Rinda::TupleBag


#1

Hello

In the current version of Ruby
(http://svn.ruby-lang.org/repos/ruby/trunk/lib/rinda/tuplespace.rb)
Rinda::TupleBag is implemented with hash by tuple size and then with
array.
This realization is simple and fast on very small amount of data, but
scales very bad (especially in searching).

How will it be rewritten? Is there any attempts to make faster the
standard version?


#2

Hello

In the current version of Ruby
(http://svn.ruby-lang.org/repos/ruby/trunk/lib/rinda/tuplespace.rb)
Rinda::TupleBag is implemented with hash by tuple size and then with
array.
This realization is simple and fast on very small amount of data (e.g.
on writing), but
scales very bad in reading and searching.

How can it be rewritten?
May be other realizations of tuplespaces are more scalable and fast?
Is there any attempts to make faster the standard version?


#3

On Oct 15, 2007, at 9:29 AM, Alex V. Breger wrote:

Is there any attempts to make faster the standard version?
I’m working on creating a faster tuple space implementation called
Marinda that is completely independent of Rinda, though it won’t be
ready for release in the near future. All the tuple space
functionality is implemented, and I’m using it in a production
setting, but the scalable tuple space matching algorithm isn’t
implemented (which is the main reason why I haven’t released it
yet). A scalable algorithm is challenging, but it should be more
doable with my implementation than in Rinda since I restrict tuples
to be values rather than allowing object references (via DRb) like
Rinda does. I’m currently reading the literature for some insights
on a suitable algorithm. Unfortunately, I have a number of things to
work on so implementing a scalable algorithm is lower down in my
priorities. Anyway, for details on the design, see my talk slides at

http://www.caida.org/publications/presentations/2007/
young_ark_syslunch/

–Young


#4

On Oct 15, 2007, at 09:29 , Alex V. Breger wrote:

In the current version of Ruby
(http://svn.ruby-lang.org/repos/ruby/trunk/lib/rinda/tuplespace.rb)
Rinda::TupleBag is implemented with hash by tuple size and then
with array.
This realization is simple and fast on very small amount of data (e.g.
on writing), but
scales very bad in reading and searching.

How can it be rewritten?

I have heard of attempts at backing TupleSpace with a database, but
I’ve not heard of any being completed.

May be other realizations of tuplespaces are more scalable and fast?
Is there any attempts to make faster the standard version?

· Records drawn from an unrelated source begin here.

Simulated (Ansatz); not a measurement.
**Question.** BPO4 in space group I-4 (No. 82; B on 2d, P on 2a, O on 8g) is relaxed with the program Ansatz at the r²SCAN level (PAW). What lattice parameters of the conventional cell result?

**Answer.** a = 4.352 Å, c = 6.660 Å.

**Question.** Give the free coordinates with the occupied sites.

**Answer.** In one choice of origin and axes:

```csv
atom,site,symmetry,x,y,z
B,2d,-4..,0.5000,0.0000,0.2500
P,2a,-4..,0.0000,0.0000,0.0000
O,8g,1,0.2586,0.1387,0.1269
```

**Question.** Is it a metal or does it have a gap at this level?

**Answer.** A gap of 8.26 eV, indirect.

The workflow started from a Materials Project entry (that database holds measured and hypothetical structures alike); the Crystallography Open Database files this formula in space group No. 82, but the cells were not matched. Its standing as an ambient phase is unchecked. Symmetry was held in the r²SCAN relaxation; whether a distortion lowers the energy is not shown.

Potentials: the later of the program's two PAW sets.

In ruby, not to my knowledge.


#5

Shawn A. wrote:

I’ve thrown something together that uses KirbyBase (flat text ruby DBMS)
as
the back end. Let me know if that interests you.

This does NOT support transactions.

/Shawn

Sorry to disturb the entire list.

Shawn,

I’d like to see your implementation in KirbyBase.

I’m at: WayneFChin @ gmail DOT com

Thanks,

–Wayne


#6

I think we need a rewrite of standard rinda’s implementation, e.g.
with Hashes, not by arrays.
We need faster verison in ruby, because current version is too slow
even on not so big databases.


#7

I’ve thrown something together that uses KirbyBase (flat text ruby DBMS)
as
the back end. Let me know if that interests you.

This does NOT support transactions.

/Shawn


#8

Alex V. Breger wrote:

I think we need a rewrite of standard rinda’s implementation, e.g.
with Hashes, not by arrays.
We need faster verison in ruby, because current version is too slow
even on not so big databases.

Is this even possible? IIRC, rinda uses #=== to match each element of
the tuples. Hash won’t do that.


#9

On Oct 25, 2007, at 08:35 , Alex V. Breger wrote:

I think we need a rewrite of standard rinda’s implementation, e.g.
with Hashes, not by arrays.

Last I read the code, Rinda would work with either an Array or a Hash
as the underlying data structure. I seem to recall that anything
supporting #each would work, but I’m not sure.

We need faster verison in ruby, because current version is too slow
even on not so big databases.

Don’t rewrite, profile.


#10

On Oct 15, 2007, at 11:54 PM, Eric H. wrote:

I have heard of attempts at backing TupleSpace with a database, but
I’ve not heard of any being completed.

i’ve backed it by sqlite, but not all functionality works due to the
requirements of remote objects being connected in memory to other
host in the current impl - i hacked in ‘reconnect/unmarshal’
functionality but it’s not fully tested. it’s way faster for big
objects and persistent. ultimately i decided that a total rewrite
based on sqlite would be the way to go.

cheers.

a @ http://codeforpeople.com/


#11

@hash[size] ||= []
@hash[size].push(ary)

Hashed by sizes and array for storing tuples of one size

Can we use tree of hashes here instead of hash of arrays? It can be
useful for any hierarchical data pushed into TupleBag, if we have a
lot of tuples with same length (e.g. rdf or xml data).